Lingala is a Bantu language spoken throughout the northwestern part of the Democratic Republic of the Congo and a large part of the Republic of the Congo, as well as to some degree in Angola and the Central African Republic. It has over 10 million speakers.
In the 19th century, before the creation of the Congo Free State, the Bangala, or 'river people', were a group of similar Bantu peoples living and trading along the bend of the Congo River, from Irebu at the mouth of the Ubangi River to the Mongala River. The spoke similar languages such as Losengo natively, but the trade language used by the Bangala was Bangi (Bobangi), the most prestigious language downstream, spoken natively between Stanley Pool (Kinshasa) and Irebu, and people upstream of the Bangala took Bangi to be the Bangala language, as did European missionaries.
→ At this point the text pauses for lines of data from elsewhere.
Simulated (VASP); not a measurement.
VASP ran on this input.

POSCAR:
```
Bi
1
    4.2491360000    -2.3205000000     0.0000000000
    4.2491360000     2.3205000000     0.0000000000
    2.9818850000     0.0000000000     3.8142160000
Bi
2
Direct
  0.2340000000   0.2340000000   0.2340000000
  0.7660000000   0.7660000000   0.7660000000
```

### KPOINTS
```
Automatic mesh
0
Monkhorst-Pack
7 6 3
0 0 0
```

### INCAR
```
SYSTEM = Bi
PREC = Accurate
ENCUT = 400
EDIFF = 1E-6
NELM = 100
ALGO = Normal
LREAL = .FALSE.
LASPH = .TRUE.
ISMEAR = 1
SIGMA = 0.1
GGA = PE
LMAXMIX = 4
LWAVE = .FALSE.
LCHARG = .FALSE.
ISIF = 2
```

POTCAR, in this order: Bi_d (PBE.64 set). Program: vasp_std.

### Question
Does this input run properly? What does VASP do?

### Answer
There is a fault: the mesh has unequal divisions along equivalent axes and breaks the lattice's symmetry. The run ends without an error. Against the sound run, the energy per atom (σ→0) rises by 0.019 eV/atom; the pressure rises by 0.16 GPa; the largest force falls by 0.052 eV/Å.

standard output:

In the last two decades of the 19th century, after the forces of Leopold II of Belgium conquered the region and opened it to commercial exploitation, trade Bangi came into wider use. The colonial administration, in need of a common language for the region, started to use the language for administrative purposes. The language had already simplified somewhat compared to local Bantu languages, in its sentence structure, word structure and sounds were simplified, and speakers borrowed words and constructs liberally from other languages. However, the fact that speakers had very similar native languages prevented Lingala from becoming a pidgin along the lines of Kituba.